Here are four stories currently on the front page at CNN Money:
Strength in the health care sector gave stocks a shot in the arm Tuesday, pushing the Dow and S&P 500 to new record highs.
All three major indexes closed at least 0.5% higher. The Dow Jones industrial average hit two new records: an intraday high of about 14,684, and a record close at 14,662.
The S&P 500 closed at a record high of 1,570.
The Dow and S&P have hit several new records during a solid 2013. Even with a slight retreat Monday, all three indexes are still up between about 8% and 12% for the year.
U.S. stocks have been on a tear in 2013 and individual investors are still bullish, according to a new survey released Wednesday.
A majority of 1,100 investors surveyed by Fidelity said they expect the S&P 500 to end the year with gains.
Only 12% expect the benchmark index to end lower, and less than a third expect it to finish the year flat.
So far this year, all three major U.S. indexes have already logged double-digit percentage gains. And it’s only April.
The pace of hiring by private employers slowed last month. Only 158,000 jobs were added, according to a report issued Wednesday by payroll-processing firm ADP.
This missed the consensus forecast from Briefing.com of 197,000 jobs, and was a sharp drop from February’s job growth, which was revised upwards to 237,000 jobs added.
U.S. stocks were little changed early Wednesday, following a weaker-than-forecast report about private sector job growth.
The Dow Jones industrial average and S&P 500, which both finished at record highs a day earlier, slipped 0.1%. The Nasdaq was flat.
Payroll processing firm ADP reported Wednesday that the U.S private sector added 158,000 jobs in March.
(Note that this last story was posted at 9:56 AM, 26 minutes after the market opened.)
Here’s a story on NBCNews.com that I don’t see an analogue for on CNN Money:
In the last 10 months, stocks have risen nearly 25 percent, as measured by the S&P 500 index. Since August, 2010, the broader Wilshire 5000 index has powered ahead by 50 percent — a rally that’s created more than $6 trillion in wealth for U.S. households, corporations, pension funds and other institutional investors.
Only that last article — and near the bottom of it — connects the path between the rising stock market, rising profits, and sluggish job growth. Only that last article has bothered to look at the relationship between management and labor and a coin in which one side is a Krugerrand and the other is an IOU. Only that last article — and even it isn’t really asking any big questions — is using the data at hand to examine the fundamental claim of this country’s economy: that when business does well, we all do well.
Business is doing very well right now. (Maybe too well, but that’s another story.) Workers, on the other hand, are not. As that last article states, almost with an audible shrug:
One big source is workers’ wages — which have been falling, after adjusting for inflation. As business improves, more of that cash is heading straight to the corporate bottom line.

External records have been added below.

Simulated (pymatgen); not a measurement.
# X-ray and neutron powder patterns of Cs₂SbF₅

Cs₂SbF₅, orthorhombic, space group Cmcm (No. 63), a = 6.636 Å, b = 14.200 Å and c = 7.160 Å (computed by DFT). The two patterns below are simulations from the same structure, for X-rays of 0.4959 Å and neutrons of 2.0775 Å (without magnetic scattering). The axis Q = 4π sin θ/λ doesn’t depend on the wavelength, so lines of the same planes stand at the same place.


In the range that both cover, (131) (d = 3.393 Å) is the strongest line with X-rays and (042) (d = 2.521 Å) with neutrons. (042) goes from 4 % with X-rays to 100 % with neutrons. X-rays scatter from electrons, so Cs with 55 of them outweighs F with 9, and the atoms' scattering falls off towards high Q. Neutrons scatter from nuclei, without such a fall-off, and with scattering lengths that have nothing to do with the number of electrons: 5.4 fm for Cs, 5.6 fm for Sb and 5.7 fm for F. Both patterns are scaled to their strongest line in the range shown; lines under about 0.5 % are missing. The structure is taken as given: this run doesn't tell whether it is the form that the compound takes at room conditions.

It’s not hard to see why. With unemployment still at 7.7 percent, few workers have leverage to demand a raise. Many companies have also been able to meet increased demand by asking their existing workers to put in more hours and check their email on weekends. Globalization continues to offer opportunities to outsource work to low-wage, overseas markets.
However, the author then goes on to say:
As the job market improves, and companies continue adding more full-time workers, that added profit may begin to slow.
Click here and then read that sentence again. That’s a guy not reading his own writing.
There is no evidence that the job market will improve. None. There’s no reason for it to. Wal-Mart, currently around its all-time stock high, doesn’t have enough employees to get stock on the shelves. Molina Healthcare, whose stock is currently about where it’s hovered for a while, is one of many companies now looking to bring in cheap foreign labor to replace fired local workers. These are not companies struggling to make ends meet, they’re companies who learned a lesson from the recession: that they can do fine without hiring people.
I’ve said before and will continue to say it: High unemployment is not a problem for corporate America, it’s a solution. With labor completely devalued, companies are free to pay what they want and ask in return for whatever they want from people desperate to get a job, any job. They don’t have to raise wages, don’t have to offer benefits, don’t have to hire anyone, and what do they get in return? A bigger bottom line and increased investment. No matter if you’re a store that doesn’t have enough workers to actually put stock on the shelves for people to buy, in the short term those workers you don’t have are making you money. It’s not like employee-starved Wal-Mart isn’t opening any new stores (remember, they bring JOBS to the area, argue people who have nothing but contempt for cashiers at Wal-Mart.)
CNN Money believes that investors are “rattled” by the poor jobs market even as they report record highs and a seemingly endless bull party on Wall Street. This is a definition of “rattled” which doesn’t seem to include the idea that companies who don’t hire people can’t make money. And when the only moral obligation of a company is to make money and make investors happy, why do any hiring that might jeopardize that? Why not instead just race to the bottom and see who can get the most out of workers while paying them the least?
If there was ever a time in which trickle-down Reaganomics was proven to be an obvious lie, this would be it. But instead we report on these things as all separate (and contradictory) stories, not bothering to step back and look at the big picture that’s being revealed.